Bankruptcy Tourism and the European Union’s Corporate Restructuring Quandary: The Cathedral in Another Light
The US bankruptcy system is regarded as the preeminent bankruptcy system in the world due to its ability to secure high creditor recovery rates, preserve value for stakeholders, and facilitate successful restructurings of financially viable entities. It is recognised as ‘the model to which European restructuring laws should aspire’ (see indicatively the EU Commission’s ‘Study on a New Approach to Business Failure and Insolvency’ (2016), Tilley (2005) and Pochet (2002)). In fact, the EU has been extremely clear about its aspirations and the reasons for them. One of the EU’s primary policy objectives is to strengthen the economy and the single market by stimulating investment to create jobs. Bolstering capital markets and encouraging cross-border investment is a prerequisite to this objective. The free flow of capital is one of the EU’s fundamental principles. But suboptimal restructuring processes diminish creditor recoveries and inhibit capital flow. Divergent restructuring laws preclude successful restructurings and risk assessment, which drives up borrowing costs and—in many cases—restricts access to credit entirely. This is the primary reason the EU has focused on modeling an optimal restructuring framework for implementation across Member States.
Unfortunately, as it currently exists, the framework is undermined by two intractable problems: 1) significant divergence of substantive restructuring law across Member States that undermines predictability and promotes disparate treatment; and 2) lack of restructuring experience in the judiciary that suppresses efficient and successful restructurings. Scholars have suggested various means to address these problems, but progress has been elusive. Indeed, the EU works through recommendations and directives in order to encourage Member States to make substantive changes to national law. The EU has repeatedly attempted to encourage Member States to modify substantive restructuring law to align with policy objectives, but the urgings have been met with inaction. There is no reason to believe that this intransigence will abate any time soon.

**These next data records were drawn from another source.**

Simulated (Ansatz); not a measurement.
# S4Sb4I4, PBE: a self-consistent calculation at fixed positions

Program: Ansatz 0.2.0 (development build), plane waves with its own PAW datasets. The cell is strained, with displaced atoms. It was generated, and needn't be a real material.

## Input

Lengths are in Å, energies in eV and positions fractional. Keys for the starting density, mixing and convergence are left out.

My Article ‘Bankruptcy Tourism and the European Union’s Corporate Restructuring Quandary: The Cathedral in Another Light’ (forthcoming in the University of Pennsylvania Journal of International Law) proposes a novel vantage point from which to view the EU’s restructuring framework. The EU cannot abide a protracted timeline for correction. Instead, the EU should consider a radical alternative: facilitating bankruptcy tourism in order to afford corporations increased discretion as to the location of restructuring cases. If implemented, certain Member States will aggressively modify substantive and procedural restructuring laws in order to attract Megacases. In a new regulatory environment premised on a forum-shopping model, distressed corporations will be able to easily access restructuring laws in a variety of Member States. In some respects, the market of distressed companies will help select which Member States have optimal substantive law and procedure. As cases pool in a select group of jurisdictions, judges in these courts will repeatedly encounter meaningful restructuring issues and develop a thoughtful approach to key, case-dispositive issues. Over time, a more predictable restructuring system emerges, improving creditor recoveries, bolstering capital markets, and encouraging cross-border lending. This virtuous cycle may sound optimistic, but this phenomenon has animated the US bankruptcy system over the last 30 years.
My legislative proposals focus on a new conceptualization of a company’s centre of main interests that better aligns EU venue provisions with US law but with meaningful distinctions to avoid abuse. I acknowledge that easing venue regulations increases the risk of abusive or fraudulent tourism. Consequently, I further propose procedural changes that empower courts to better investigate malfeasance that may be the true motivation for tourism.
Ultimately, there is extensive literature exploring the EU’s restructuring framework and how to improve it. This Article offers a view of the cathedral in another light. Controlled bankruptcy tourism may be a necessary lever for addressing intractable framework deficiencies. By fostering the creation of judicial hubs with optimal restructuring laws and experienced jurists, tourism would allow the EU to promptly address legal and structural deficiencies. But in order to enjoy these benefits, the EU must first revise its restructuring laws in order to facilitate tourism. My Article includes multifaceted proposals designed to encourage the beneficial aspects of bankruptcy tourism but, at the same time, avoid negative externalities that could destabilize the restructuring system.
Samir D. Parikh is Professor of Law at Lewis & Clark Law School.